South-western Wisconsin and parts of the adjacent states of Illinois,
Iowa and Minnesota are known as the driftless area, because, although
bordered by drift sheets and moraines, it is free from glacial deposits.
It must therefore have been a sort of oasis, when the ice sheets from
the north advanced past it on the east and west and joined around its
southern border. The reason for this exemption from glaciation is the
converse of that for the southward convexity of the morainic loops.

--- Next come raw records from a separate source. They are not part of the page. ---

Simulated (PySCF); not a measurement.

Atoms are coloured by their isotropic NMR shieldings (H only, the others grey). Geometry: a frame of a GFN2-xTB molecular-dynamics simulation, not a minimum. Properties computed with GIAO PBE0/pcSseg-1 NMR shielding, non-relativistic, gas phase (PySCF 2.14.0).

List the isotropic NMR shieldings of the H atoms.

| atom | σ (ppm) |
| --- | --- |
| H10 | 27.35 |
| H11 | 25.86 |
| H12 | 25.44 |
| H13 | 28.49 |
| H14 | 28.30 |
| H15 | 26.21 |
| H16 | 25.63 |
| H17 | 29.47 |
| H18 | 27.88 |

For while they mark the paths of greatest glacial advance along lowland
troughs (lake basins), the driftless area is a district protected from
ice invasion by reason of the obstruction which the highlands of
northern Wisconsin and Michigan (part of the Superior upland) offered
to glacial advance.
The course of the upper Mississippi river is largely consequent upon
glacial deposits. Its sources are in the morainic lakes in northern
Minnesota. The drift deposits thereabouts are so heavy that the present
divides between the drainage basins of Hudson Bay, Lake Superior and the
Gulf of Mexico evidently stand in no very definite relation to the
preglacial divides. The course of the Mississippi through Minnesota
is largely guided by the form of the drift cover. Several rapids and
the Falls of Saint Anthony (determining the site of Minneapolis) are
signs of immaturity, resulting from superposition through the drift
on the under rock. Farther south, as far as the entrance of the Ohio,
the Mississippi follows a rock-walled valley 300 to 400 ft. deep,
with a flood-plain 2 to 4 m. wide. This valley seems to represent the
path of an enlarged early-glacial Mississippi, when much precipitation
that is today discharged to Hudson Bay and the Gulf of St Lawrence was
delivered to the Gtilf of Mexico, for the curves of the present river
are of distinctly smaller radii than the curves of the valley.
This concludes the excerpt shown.